June 17–October 30, 2016
Prinz-Eugen-Straße 27
1030 Vienna
Austria
The invention of photography in 1839 was both fascinating and horrifying to artists. While portraitists had good reason to fear a drastic shrink in their market, others soon discovered the multiple possibilities of this new medium. They used it to disseminate their works in cheap reproductions and also to find out about international trends in art. Photographs soon became indispensable to artists as memory aids or as direct sources. Many artists learned to use a camera themselves or engaged professional photographers who thus found a new niche in the market. Artists avidly took photographs while travelling, in the studio, and as part of art tuition—seriously or for the fun of it—and the images they produced strayed far from conventions. The exhibition Inspiration Photography. From Makart to Klimt, on show in the Orangery at the Lower Belvedere from June 17 to October 30, 2016, addresses a subject that touches on a taboo. The phenomenon will be illustrated by several “case studies” grouped into three themes: painters collect photographs, painters use photographs, painters take photographs.
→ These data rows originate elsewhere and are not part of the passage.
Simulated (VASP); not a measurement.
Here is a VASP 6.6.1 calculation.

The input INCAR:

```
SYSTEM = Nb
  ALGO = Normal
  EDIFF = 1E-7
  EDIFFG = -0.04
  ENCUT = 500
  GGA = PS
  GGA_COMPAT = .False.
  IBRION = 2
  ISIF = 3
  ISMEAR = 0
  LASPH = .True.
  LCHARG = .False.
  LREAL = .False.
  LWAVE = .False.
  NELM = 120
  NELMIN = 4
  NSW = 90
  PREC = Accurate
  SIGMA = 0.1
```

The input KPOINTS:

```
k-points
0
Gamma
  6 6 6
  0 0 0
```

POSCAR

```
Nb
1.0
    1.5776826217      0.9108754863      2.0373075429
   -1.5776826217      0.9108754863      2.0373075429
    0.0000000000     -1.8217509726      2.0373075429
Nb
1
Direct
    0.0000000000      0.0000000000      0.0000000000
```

Although it was widely known among contemporaries that painters from Hans Makart to Gustav Klimt and the Künstler-Compagnie had a penchant for photography, that it was practised and collected at the Vienna academy, after 1900 this was no longer openly discussed. The accustomed playful and creative approach to the medium was lost precisely at a time when the Vienna Secession first exhibited photographs as artworks in their own right.
“The arrangement of works in the exhibition gives visitors the possibility to explore the varied relations between painting and photography—the use of the new medium was connected to feelings of fear, fascination and inspiration while at the same time it shows surprisingly playful approaches,” says Agnes Husslein-Arco, Director of the Belvedere and 21er Haus.
Inspiration Photography: How this new technology was used in art
An interest in the technical image pervades the entire spectrum of painting in the 19th century. Photography was used by artists specializing in history or Orientalist painting, painters who worked in the style of “Atmospheric Impressionism” or Symbolism, and creators of decorative interior schemes, stately portraits, and intimate genre scenes. The initial, not entirely unfounded, fears about visual art being marginalized by technology changed as artists ingeniously integrated these new possibilities into the creative processes behind their artworks. In the exhibition, numerous examples will demonstrate, for the first time, Austrian artists’ creativity in this field.
“Many contemporary sources prove that from 1875/80 artists were reaching for the camera at the very start of their careers as painters. Although photography was not part of the official training at the Academy of Fine Arts in Vienna, Leopold Carl Müller, for instance, seems to have taught his students his own practice of photographing models’ poses as a memory aid or direct source,” says curator Monika Faber.
Painters as photographers
Hans Makart as well as the Orientalist painter Leopold Carl Müller freely used photography. In 1875/76, while they were both in Cairo, the “photographic machine was continuously in use,” as one journalist reported home. They captured architecture and studies of people, nudes, and group portraits as memory aids, resource material, or simply for pure enjoyment. There is no way of knowing exactly who was the photographer behind each image. As countless examples from Alfred Roller to Artur Nikodem reveal, many of them knew how to use a camera with a freedom that professional photographers or the snap-happy aficionado lacked.
The camera in the studio
A completely different category is represented by the staged images showing artists trying out particular poses, costumes and accessories, for example by the young Gustav Klimt, Adolf Hirémy-Hirschl, and Johann Viktor Krämer. More and more of these photos are emerging from artists’ estates. The camera could document a pose more quickly than any pencil and capture it as a study or source, albeit without the mythological, historical or allegorical context. What appeared at that time before the camera in terms of trumpeting angels (on mattresses rather than clouds), heroic warriors (holding picture frames instead of shields) or costumed mannequins, today transports us to a surreal world where facts and dreams, fantasies and prosaic details merge in an exciting way. It is a world that bears no relation to our usual image of the 19th century.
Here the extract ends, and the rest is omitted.